One option is to use a trait and concrete types.

Hi kpreid, thanks for the quickly answer. Let me elaborate better with an practical example.

If I had to abstract a Geometric 2D Space with a enum to the Axis, and a dot in space as a struct

enum Axis {
  X(i8),
  Y(i8)
}
struct Dot {
  x: Axis,
  y: Axis
}

If I implement Add traits to Axis and Dot, and Index trait to Dot, with those cases above, I can perform:
Axis::X + Axis::X, Axis::Y + Axis::Y, Dot + Axis::X (increasing Dot::x) and Dot + Axis::Y (increasing Dot::y).

Thinking in Algebra context, add Axis::X + Axis::Y would make a Dot, not an Axis. But as a said in previous example, I don't want to return this Dot in 2D space, I just want to this be an "impossible" case, and want to check this statically not at runtime.

(Considering a N-Space, Axis variant rising lead to a 2^N exhaustive match)

Is it possible?

Luckily the Add trait supports an optional Rhs type.

So, if you make two different types for X and Y, not one enum, is that not sufficient? What do you want to do that needs an enum?

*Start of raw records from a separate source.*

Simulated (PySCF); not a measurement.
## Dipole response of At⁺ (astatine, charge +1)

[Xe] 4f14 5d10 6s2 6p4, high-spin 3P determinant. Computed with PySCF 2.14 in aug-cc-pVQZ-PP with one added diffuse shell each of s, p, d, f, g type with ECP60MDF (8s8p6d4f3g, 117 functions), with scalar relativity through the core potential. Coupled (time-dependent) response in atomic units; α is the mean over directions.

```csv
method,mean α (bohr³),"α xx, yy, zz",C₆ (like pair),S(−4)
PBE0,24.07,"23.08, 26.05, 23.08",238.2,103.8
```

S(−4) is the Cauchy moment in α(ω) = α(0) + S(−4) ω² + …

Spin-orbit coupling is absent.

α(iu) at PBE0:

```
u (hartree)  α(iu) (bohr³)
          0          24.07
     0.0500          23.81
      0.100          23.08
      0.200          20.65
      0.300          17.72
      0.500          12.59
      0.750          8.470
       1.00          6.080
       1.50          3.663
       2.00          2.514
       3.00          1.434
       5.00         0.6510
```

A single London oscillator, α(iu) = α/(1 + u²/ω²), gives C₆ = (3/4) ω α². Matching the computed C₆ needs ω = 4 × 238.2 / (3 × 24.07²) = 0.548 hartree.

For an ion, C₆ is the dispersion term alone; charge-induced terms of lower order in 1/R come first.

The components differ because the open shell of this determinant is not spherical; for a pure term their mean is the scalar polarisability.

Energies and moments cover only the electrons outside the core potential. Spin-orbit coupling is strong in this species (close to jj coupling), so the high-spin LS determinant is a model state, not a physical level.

Would be nice if you could define trait impls as const, then you might be able to figure out a way to do this with const assert?

This 3-Space case is just one example that lead the sitation that I want to know if its possible. But other logics, for other cases could lead to the same question:

"Wow, can I verify and forbidden this at compile time with some flag to compiler?"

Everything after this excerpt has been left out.